Cannon Golf Club – Having A (Cannon) Ball
By E. Nolan
Great golf arcs around the southern Twin Cities like scattered rays of sunshine. Southwest to Dacotah Ridge, straight south to Wedgwood Cove, southeast to the Jewel, you know about all of those… but what about what’s in between? Cannon Golf Club is closer than the aforementioned three, just north of Cannon Falls (and West of 52) and well worth its own drive. Commuters to and from Rochester pass it every day, and likely press their longing faces against their windows while doing so. (Can’t be just me.) It looks like a great place to play, and those fortunate (and/or wise) enough to exit and give it a shot (give or take 90) realize its genuine greatness.
A golfer from Rochester who plays Cannon Golf Club “Ten to twelve times a year,” claims (in his words), “It and the Jewel are the best golf options in Rochester, and they’re each 45 minutes north of us.” When asked what makes Cannon Golf Club worth the drive he mentions several things, but begins and ends with the high quality of golf. “As great as it looks from the road, it’s even better on the course.” He and I are apparently on the same page there. Cannon Golf Club is repetitive only in that it is tough then easy, tough then easy. It never pushes you too hard, never backs off too much. The design makes compromises throughout (give a little, take a little) and provides variety that is, in fact, so great, that while the risks are definitely plenty… the rewards are typically even more plentiful. It is wide open on the plains, and super tight along the river. There are great scenic holes, captivating forced carries, and multiple ways to play most of the holes off the tee.
General Manager Erik Fox will tell you, openly, (and refreshingly, honestly) that they probably only get 7 full months of golf each year, but that every one of those seven is great at Cannon Golf Club. He’ll also admit that there are several holes that may be a bit too difficult, but that smart play will always make your round more enjoyable. “Our greens are typically small and a bit on the narrow side and many have (more than) enough slope.” He’s right on all counts. I’ve never seen Cannon Golf Club in poor condition. The maintenance staff is always on point. The superintendent’s battle (along the river and with so many lowlands) can’t be easy, but he always seems to win. They (management and maintenance) deserve a great deal of credit for that.

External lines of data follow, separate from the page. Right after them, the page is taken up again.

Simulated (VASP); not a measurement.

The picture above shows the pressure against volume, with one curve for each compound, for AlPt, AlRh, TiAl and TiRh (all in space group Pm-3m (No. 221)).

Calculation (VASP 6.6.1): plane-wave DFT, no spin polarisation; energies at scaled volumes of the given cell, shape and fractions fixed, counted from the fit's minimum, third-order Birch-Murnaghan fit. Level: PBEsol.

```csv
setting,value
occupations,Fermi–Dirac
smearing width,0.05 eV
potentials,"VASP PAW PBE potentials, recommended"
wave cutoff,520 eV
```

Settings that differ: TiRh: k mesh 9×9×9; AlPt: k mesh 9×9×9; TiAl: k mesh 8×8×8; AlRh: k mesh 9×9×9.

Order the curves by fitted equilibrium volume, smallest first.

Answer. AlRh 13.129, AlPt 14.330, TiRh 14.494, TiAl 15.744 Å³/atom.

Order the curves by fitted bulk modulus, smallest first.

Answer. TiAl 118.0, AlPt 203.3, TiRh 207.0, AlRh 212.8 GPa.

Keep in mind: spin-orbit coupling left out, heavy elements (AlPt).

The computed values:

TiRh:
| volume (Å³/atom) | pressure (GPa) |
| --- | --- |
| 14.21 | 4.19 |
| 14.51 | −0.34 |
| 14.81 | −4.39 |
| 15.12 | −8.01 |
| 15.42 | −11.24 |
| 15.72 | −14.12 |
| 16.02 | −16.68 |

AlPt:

Let’s take a quick tour of the course. An elevated tee shot, adjacent the clubhouse and pro shop, fires you straight out, deep into a valley, and then quickly back up (the next two holes) before dropping you down by the river for your first real challenge on holes 4 and 5, snugly hugged by the river. (I have yet to avoid the river on #4. Maybe I should hit left-handed next time.) Many people consider the beautiful little marsh-guarded 7th to be the best hole on the front. It’s definitely quite different from all the others. The difficulty multiplies heading off on the back nine, as you face arguably the toughest test at #10. A creek-carrying approach to a super-slanted green (back to front) makes you want to be short, but short is in the water. It’s almost a no-win, but it’s a pretty hole. It likely maintains a love-hate relationship with every regular golfer at Cannon. The next trio of holes tends to be the most popular on property, as water guards the tee shots on all three, and the par 3 twelfth is an absolute knockout. (Beautiful and/or will knock your scorecard out.) A full pond carry tee shot to a peninsular green, the surrounding “Autumn amphitheater” is an eye-opener these days, throughout September into October. You can settle down a little at 14 and 15, as those two cross over, and are carved back into, the same terrain as the front nine, and then there’s one more giant change of pace, as the final three holes take on a more links-style, out in the wide open “wild western” part of the property.
The description briefly relays how many different natural elements come into play throughout the routing. It’s true that the most beautiful holes definitely have the potential to be the most punitive and yet there are so many great scoring opportunities you’ll likely find four or five scorecard highlights for every #?*! (coded curse).
With value-packed competitive rates (and a great Friday Night Fish Fry), the tee sheet stays pretty full daily. But there’s definitely room for you. Rest assured, Cannon fires on all cylinders. Especially in September!